Lesson Learned??
I have no idea how many times I've heard it and I've heard it from high school players and coaches all the way up to the pros.
When a team or player or coach, for that matter, does something stupid or doesn't do something they've been practicing and working on forever, I always hear and you always hear, 'well that's something we just have to learn from,' or 'well we'll learn from this and we'll know not to do it next time.'
And then of course, like last night in Orlando for the Thunder, next time comes and no one appears to have learned a darned thing.
The Thunder jumped up big on Orlando in Oklahoma City back in December and still had a 16-point lead in the fourth quarter.
The Thunder took an early night off but the Magic kept right on playing and came within a Serge Ibaka blocked shot with a second and a half to play of coming all the way back and winning the game.
I remember Kevin Durant and others saying things like, 'we have to stop letting teams get back into games, when we have someone down we have to keep on going.'
Durant and everyone else that night preaching that message had preached it before.
And then came last night and a 16-point lead on the road this time against the Magic and again Orlando refused to quit while the Thunder seemed to mentally go off to Disneyworld.
The fourth quarter was as bad a 12 minutes of basketball as you're likely to see from the Thunder. No offense, no defense when it mattered most and turnovers by the peach basket.
After last night's game everyone fell on their swords and accepted blame and rightfully so because there was plenty to go around.
Today at practice, which went longer than planned, Scott Brooks told those of us who were there that he and his players spent a lot of time going over the film from last night and talking about what went wrong and where things need to improve.
"We built a great lead and then we relaxed," he admitted. "And then the last play was so out of character for us but we understand what we could have done better. It was a team thing."
Indeed, only one player on the team was able to get back on defense on the last play and when you're outnumbered 3-to-1 there's not a whole lot you can do.
Brooks said he understands why so many fans and media are focused on the last play of the game but to his credit he also said, "there's so many plays that we could have made prior to that that wouldn't have put us in that position to begin with."
In other words the Thunder screwed that one up last night long before the last play.
Now we turn our attention to Sunday when Carmelo Anthony and the circus that is the New York Knicks come to town.
The Knicks have struggled all season and have either been way up, like Friday night when they clobbered the Nuggets in Denver, or way down, like a few nights before when they lost to the lowly Milwaukee Bucks.
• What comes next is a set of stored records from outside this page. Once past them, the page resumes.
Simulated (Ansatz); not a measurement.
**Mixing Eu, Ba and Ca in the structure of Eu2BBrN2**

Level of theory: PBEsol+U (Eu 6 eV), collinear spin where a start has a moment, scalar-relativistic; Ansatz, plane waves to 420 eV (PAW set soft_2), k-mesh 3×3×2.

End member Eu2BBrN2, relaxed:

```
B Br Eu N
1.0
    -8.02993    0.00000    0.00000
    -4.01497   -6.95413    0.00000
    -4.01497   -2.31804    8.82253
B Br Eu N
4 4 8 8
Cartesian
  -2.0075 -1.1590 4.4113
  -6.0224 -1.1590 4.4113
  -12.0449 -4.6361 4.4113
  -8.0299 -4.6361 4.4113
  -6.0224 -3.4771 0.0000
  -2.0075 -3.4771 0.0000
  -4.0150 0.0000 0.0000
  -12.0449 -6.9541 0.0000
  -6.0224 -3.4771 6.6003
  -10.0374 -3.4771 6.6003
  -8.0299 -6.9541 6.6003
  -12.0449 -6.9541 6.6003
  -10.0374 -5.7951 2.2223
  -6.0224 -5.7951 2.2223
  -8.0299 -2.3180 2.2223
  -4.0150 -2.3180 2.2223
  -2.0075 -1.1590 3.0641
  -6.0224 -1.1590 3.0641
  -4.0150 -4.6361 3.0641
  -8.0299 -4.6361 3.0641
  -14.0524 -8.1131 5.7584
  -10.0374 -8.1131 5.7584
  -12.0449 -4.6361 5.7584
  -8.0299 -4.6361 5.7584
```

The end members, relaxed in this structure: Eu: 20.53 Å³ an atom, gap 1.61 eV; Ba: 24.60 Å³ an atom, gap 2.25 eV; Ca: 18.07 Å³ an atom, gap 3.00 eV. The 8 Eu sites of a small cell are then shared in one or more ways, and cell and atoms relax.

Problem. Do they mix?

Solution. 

A lot of folks are wondering which Knicks team will show up, the one at the top of the roller coaster like in Denver or the one at the bottom of the elevator shaft like in Milwaukee.
As for me I'm wondering which Thunder team will show up.
The one that seemed to have learned its lesson when it played the Knicks in New York on Christmas Day, getting a big lead that just kept getting bigger or the one we saw last night.
The one that got a big lead again and instead of remembering lessons that had been administered before, just got schooled again.